My experience with C# threads is limited to say the least, so what's the best approach? Does .NET have some sort of threadsafe queue system that I can use to make sure that the results get handled properly and in order?
Depending on which version of the .NET Framework you have two pretty good options.
You can use ThreadPool.QueueUserWorkItem in any version.
int pending = table.Rows.Count;
var finished = new ManualResetEvent(false);
foreach (DataRow row in table.Rows)
{
DataRow capture = row; // Required to close over the loop variable correctly.
ThreadPool.QueueUserWorkItem(
(state) =>
{
try
{
ProcessDataRow(capture);
}
finally
{
if (Interlocked.Decrement(ref pending) == 0)
{
finished.Set(); // Signal completion of all work items.
}
}
}, null);
}
finished.WaitOne(); // Wait for all work items to complete.
If you are using .NET Framework 4.0 you can use the Task Parallel Library.

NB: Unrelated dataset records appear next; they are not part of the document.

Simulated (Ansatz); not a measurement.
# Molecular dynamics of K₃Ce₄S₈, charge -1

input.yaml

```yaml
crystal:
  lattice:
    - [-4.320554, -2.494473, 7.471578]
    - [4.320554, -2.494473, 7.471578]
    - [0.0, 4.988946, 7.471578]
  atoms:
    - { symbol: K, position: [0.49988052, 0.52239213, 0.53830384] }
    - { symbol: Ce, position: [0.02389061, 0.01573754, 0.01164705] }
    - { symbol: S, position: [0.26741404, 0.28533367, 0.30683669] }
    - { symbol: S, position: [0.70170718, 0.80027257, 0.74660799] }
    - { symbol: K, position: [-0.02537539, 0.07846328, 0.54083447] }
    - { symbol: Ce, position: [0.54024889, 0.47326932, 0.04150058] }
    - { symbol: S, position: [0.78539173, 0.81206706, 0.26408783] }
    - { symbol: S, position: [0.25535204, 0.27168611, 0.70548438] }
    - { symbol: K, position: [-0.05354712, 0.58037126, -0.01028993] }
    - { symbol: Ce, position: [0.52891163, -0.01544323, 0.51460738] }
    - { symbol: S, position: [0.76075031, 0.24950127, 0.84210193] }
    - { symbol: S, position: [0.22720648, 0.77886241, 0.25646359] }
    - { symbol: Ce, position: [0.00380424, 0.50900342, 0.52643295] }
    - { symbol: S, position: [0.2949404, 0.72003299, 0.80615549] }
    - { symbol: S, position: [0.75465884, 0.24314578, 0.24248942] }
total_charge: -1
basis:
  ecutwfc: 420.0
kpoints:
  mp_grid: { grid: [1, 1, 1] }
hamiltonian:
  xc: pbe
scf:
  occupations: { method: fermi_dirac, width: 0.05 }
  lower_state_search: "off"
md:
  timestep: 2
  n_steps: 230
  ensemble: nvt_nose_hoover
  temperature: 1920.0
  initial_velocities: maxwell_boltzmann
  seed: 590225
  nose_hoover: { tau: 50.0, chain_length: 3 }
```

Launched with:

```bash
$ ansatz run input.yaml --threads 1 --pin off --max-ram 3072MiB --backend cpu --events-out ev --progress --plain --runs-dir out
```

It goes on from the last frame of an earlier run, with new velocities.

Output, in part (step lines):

var tasks = new List<Task>();
foreach (DataRow row in table.Rows)
{
DataRow capture = row; // Required to close over the loop variable correctly.
tasks.Add(
Task.Factory.StartNew(
() =>
{
ProcessDataRow(capture);
}));
}
Task.WaitAll(tasks.ToArray()); // Wait for all work items to complete.
There are many other reasonable ways to do this. I highlight the patterns above because they are easy and work well. In the absence of specific details I cannot say for certain that either will be a perfect match for your situation, but they should be a good starting point.
Update:
I had a short period of subpar cerebral activity. If you have the TPL available you could also use Parallel.ForEach as a simpler method than all of that Task hocus-pocus I mentioned above.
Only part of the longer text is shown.